Cabinet in special meeting to consider establishing military government over islands along coast of South Carolina. Lincoln interviews two paroled Southern prisoners. Bates, Diary.

Lincoln examines case of Col. Magoffin. N.Y. Tribune, 15 April 1862.

Transmits information on Mexican affairs to House of Representatives. Abraham Lincoln to the House of Representatives, 14 April 1862, CW, 5:188.

Sen. Browning (Ill.) at White House in evening discusses with President bill to end slavery in District of Columbia, and successor for Judge Stephen T. Logan, former law partner of Lincoln in Springfield, on commission to examine into claims at Cairo, Ill. Browning, Diary; Browning to Grimshaw, 15 April 1862, Orville H. Browning Papers, Abraham Lincoln Presidential Library and Museum, Springfield, IL.

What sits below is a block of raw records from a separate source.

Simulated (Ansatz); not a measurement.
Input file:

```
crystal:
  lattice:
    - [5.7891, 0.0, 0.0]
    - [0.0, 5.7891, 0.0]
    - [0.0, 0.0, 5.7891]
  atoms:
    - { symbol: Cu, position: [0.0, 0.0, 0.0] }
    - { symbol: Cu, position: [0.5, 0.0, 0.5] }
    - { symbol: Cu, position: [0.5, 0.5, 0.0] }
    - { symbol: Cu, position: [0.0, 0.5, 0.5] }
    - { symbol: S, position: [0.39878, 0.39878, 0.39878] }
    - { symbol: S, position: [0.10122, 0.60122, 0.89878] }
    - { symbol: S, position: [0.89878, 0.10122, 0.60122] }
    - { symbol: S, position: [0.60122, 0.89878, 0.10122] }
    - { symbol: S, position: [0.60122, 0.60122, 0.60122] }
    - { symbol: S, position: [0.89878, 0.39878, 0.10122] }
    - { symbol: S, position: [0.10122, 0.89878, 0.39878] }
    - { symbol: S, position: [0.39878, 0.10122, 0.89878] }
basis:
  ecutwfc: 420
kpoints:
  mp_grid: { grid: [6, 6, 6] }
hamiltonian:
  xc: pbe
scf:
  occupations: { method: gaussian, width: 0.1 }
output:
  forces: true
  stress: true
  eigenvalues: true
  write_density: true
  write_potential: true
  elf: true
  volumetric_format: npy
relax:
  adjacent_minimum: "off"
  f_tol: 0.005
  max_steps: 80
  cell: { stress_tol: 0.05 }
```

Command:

Also in the evening, Bishop Daniel Payne of the African Methodist Episcopal Church has a forty-five-minute meeting with Lincoln, Carl Schurz and Elihu B. Washburne also present. Payne assures the President that "he had the prayers of the colored people; and since the booming of rebel cannon in Charleston harbor, first broke the stillness of morn, as the shot fell on Sumter's walls, he had prayed that God would stand behind the Government at Washington, as he had stood behind the throne of David, and the Government at Richmond might wax weaker and weaker." The President assures Payne of "his reliance on Divine Providence" and expresses a hearty wish for the welfare of the colored race. Christian Recorder (Philadelphia, PA), 26 April 1862, 2:3; Daniel A. Payne, Recollections of Seventy Years (Nashville, TN: Publishing House of the A.M.E. Sunday School Union, 1888), 146-48.